The famed spring fling known as the Masters, annually the most popular televised event in golf, begins April 7. Yet to absorb the complete spectacle of the place, nothing replaces wandering the grounds and soaking up the atmosphere. As an appetizer for those who have never crashed the Augusta National gates, we offer a few crumbs to nibble on until the opening round begins.
Leading up to the event, we'll be providing inside snapshots detailing what makes the event so special for those who have played in, won or attended the storied little invitational at the private club on Washington Road. Included are intimate places where access is extremely limited, as viewed by the players and past champions themselves.
OK, so we're nitpicking here. Going back as far as anybody can remember, the television marketing cry for the Masters has been, a "tradition unlike any other."
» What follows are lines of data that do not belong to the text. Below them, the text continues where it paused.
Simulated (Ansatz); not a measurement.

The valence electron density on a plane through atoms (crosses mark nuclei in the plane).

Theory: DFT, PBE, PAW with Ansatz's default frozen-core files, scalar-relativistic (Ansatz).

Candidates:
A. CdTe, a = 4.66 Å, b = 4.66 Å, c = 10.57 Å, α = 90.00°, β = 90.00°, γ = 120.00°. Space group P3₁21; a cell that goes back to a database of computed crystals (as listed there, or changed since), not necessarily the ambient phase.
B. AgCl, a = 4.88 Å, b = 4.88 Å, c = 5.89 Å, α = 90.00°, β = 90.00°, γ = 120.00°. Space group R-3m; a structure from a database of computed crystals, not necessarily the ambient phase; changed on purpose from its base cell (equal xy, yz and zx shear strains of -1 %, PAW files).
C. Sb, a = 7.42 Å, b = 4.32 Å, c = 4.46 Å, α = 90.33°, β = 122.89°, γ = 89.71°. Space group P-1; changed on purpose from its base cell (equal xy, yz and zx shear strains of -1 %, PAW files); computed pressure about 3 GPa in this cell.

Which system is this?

|The Butler Cabin is host to the private Green Jacket ceremony and 'fireside chat.' (Getty Images)|
Of the sacrosanct rituals summoned at Augusta National on Sunday, few have been around longer than the visit by the victor to the Butler Cabin moments after the final putt has been holed. The victor will park alongside the reigning club chairman and previous champion for a fireside chat of sorts, which can rank among the highlights of the entire week, depending on how it plays out.
Grown men weep. Television directors grimace. Fans watch it happen, occasionally as raw and unscripted as a YouTube clip. There's plenty of freestyle blabbin' in the cabin.
While much will immediately be known about the winner, less is understood about the cabins themselves, which are unique as far as private clubs are concerned. Augusta National has seven cabins on the grounds, erected for its list of moneyed, out-of-town members, who seem to annually multiply in number.
The building process began in 1953 when the first cabin was erected for President Dwight Eisenhower, an avowed golf junkie and ANGC member. He stayed at the cabin named in his honor 29 times while in office, which is probably why the club had to build more for the use of other members. Ike never left town.
The more famous Butler Cabin, a conservative, two-story edifice situated near the par-3 course and 10th hole of the tournament venue, was built in 1964 and was first used as the broadcast studio the following year. Outside of the membership and certain guests, this storied locale has not often been frequented by outsiders and remains as shrouded in mystique as anything associated with ANGC.
"I had never been in there until I won," said Mark O'Meara, the 1998 champion. "The part where they do the ceremony is downstairs, and it's all cleared out in the living room area. It's just a quiet little area, where you could put a pingpong table if you wanted.
"The bedrooms are upstairs and it's pretty cool. Upstairs, it looks just like a Southern, casual little cabin. Pretty understated, classy and simple. That's probably the best way to put it."
In short, it fits the general club theme -- semi-casual and classy. But there's a limit to the former. Club protocol calls for those staying in the cabins to hunker down for the night at a decent hour. No carousing is allowed, and security keeps tabs on what the guests are up to. No night-putting is allowed, either.
For years, the Butler Cabin has been the site of unabashed, unedited, raw honesty in the form of instant reactions by players, fresh off the golf course. It has hosted its awkward moments, too, like in 1993, when a club chairman asked a certain German winner how to pronounce his name -- during the broadcast. Just like the tournament proper, the Butler Cabin ceremony often has proven unpredictable. Just ask longtime CBS Sports director Frank Chirkinian.
"I really disliked the Butler Cabin ceremony," he told Golf Digest a few years back. "I always felt that the best thing to do would be to go right to the public presentation of the green jacket, with emotions still at a fever pitch and all the people and a national TV audience there to see it.
"To go inside the flower-infested catacombs of the Butler Cabin and watch the club chairmen perform the ceremony -- they were helpless -- really let the air out of the balloon. One year, Hord Hardin asked Bernhard Langer how he pronounced his name. Another year he asked Seve (Ballesteros) how tall he was. I would watch with my face in my hands, but the club wouldn't have it any other way. Oh, well."
Like we said, it's a singularly memorable tournament borne of multiple traditions, plural. Not all of them created equally.